Lunar regolith has proved a problem for past Lunar missions, notably
the Apollo missions, and will continue to be a concern in the future. The characteristics of regolith, including its extreme abrasiveness and electrostatic properties make Lunar operations a challenge. Because of the scarcity of collected Lunar regolith and the unique environment that must be created to represent Lunar conditions, Lunar dust behavior and characteristics are not yet fully understood.

By better understanding Lunar regolith characteristics, dust mitigation strategies and techniques can be focused to address the true obstacles. Our experiment aims to qualitatively and quantitatively explore the impact reaction of regolith in response to varying impact geometries. A pneumatic cylinder (with attached impact geometries) will provide an impact force to a bed of Lunar regolith simulant, with the resulting ejecta characteristics including size, density, direction, and velocity being recorded. Many of the related experiments in the past have used spheres as the impact geometry, but none have explored conical geometries. We will be using 3 different conical geometries at different tip angles: 45, 60, and 120 degree tips.

To simulate the environment, we will run the experiment inside a vacuum chamber and will run it in a zero gravity environment aboard the NASA Vomit Comet at Johnson Space Center. We a one of only 18 teams who will participate in the 2014 NASA Microgravity University.

What is the significance of this project?

If the resulting relationship between ejecta and impact geometry can be
successfully characterized, potentially expensive dust mitigation techniques can be tailored to areas around the astronaut or robotic explorer that are expected to encounter more detrimental dust ejecta, e.g., high velocity or denser particulate. The result would help organizations like NASA understand the characteristics of lunar dust better and help design equipment that have a drastically extended life. This can potentially decrease both the cost and weight future exploration activities as design can be done on Earth before bringing it to the Moon or Mars.

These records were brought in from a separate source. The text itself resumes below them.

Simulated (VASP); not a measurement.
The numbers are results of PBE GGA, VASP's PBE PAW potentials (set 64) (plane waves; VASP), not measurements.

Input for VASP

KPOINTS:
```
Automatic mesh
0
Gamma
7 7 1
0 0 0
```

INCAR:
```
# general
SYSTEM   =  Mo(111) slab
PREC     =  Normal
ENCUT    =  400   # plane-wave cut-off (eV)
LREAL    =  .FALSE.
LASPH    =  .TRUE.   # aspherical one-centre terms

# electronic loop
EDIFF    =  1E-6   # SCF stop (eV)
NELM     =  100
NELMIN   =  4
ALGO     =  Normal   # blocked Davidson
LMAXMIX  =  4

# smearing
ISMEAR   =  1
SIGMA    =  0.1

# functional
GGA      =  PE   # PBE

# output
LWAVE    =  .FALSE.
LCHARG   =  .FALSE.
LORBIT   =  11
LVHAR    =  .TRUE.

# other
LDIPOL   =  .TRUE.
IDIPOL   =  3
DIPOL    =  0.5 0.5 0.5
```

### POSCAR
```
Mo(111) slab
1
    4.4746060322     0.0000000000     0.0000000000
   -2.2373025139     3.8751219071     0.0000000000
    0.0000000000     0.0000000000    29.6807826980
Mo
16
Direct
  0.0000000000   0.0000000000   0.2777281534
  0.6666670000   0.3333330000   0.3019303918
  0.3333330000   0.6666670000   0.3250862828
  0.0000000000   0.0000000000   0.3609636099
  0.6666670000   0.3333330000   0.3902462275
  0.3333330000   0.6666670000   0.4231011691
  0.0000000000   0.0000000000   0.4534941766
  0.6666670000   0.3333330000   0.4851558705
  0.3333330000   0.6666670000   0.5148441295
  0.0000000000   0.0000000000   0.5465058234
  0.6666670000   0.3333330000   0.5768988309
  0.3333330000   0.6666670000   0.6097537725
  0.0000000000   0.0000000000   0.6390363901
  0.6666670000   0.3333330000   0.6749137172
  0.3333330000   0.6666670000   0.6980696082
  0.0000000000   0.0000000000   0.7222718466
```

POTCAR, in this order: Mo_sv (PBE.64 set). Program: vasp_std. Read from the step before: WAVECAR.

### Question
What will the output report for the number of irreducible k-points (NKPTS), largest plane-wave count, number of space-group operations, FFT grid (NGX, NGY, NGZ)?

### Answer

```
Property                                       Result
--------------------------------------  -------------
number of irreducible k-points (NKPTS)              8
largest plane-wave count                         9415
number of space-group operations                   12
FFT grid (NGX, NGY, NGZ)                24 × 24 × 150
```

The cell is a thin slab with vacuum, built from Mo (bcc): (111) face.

What are the goals of the project?

We are hoping to get two data sets:

1. Density of the ejected dust
2. Velocity and trajectory of the dust

We are collecting velocity and trajectory data using a technique called Particle Image Velocimetry (PIV) that involves lasers and an HD camera that will allow us to analyze the movement of the regolith after an impact which can help us isolate areas that a large amount of regolith will end up. We will collect density data using a grid of infrared emitters and detectors that will allow us to map the relative density of the regolith plume.

Once the data has been recorded, we will be using Matlab and Image Processing programs that will analyze the video we collect and map the densities of different areas of the ejecta plume over time. Our experimental setup is made specifically for PIV and we have consulted fluid dynamic graduate students who have helped verify our designs. After the flight week (May 30 – June 7) we expect about a month or two to analyze all of the flight data and compress it into a concise statement of what geometry worked best (least regolith ejecta) and what areas around the impact site are most likely to have the highest concentration of regolith.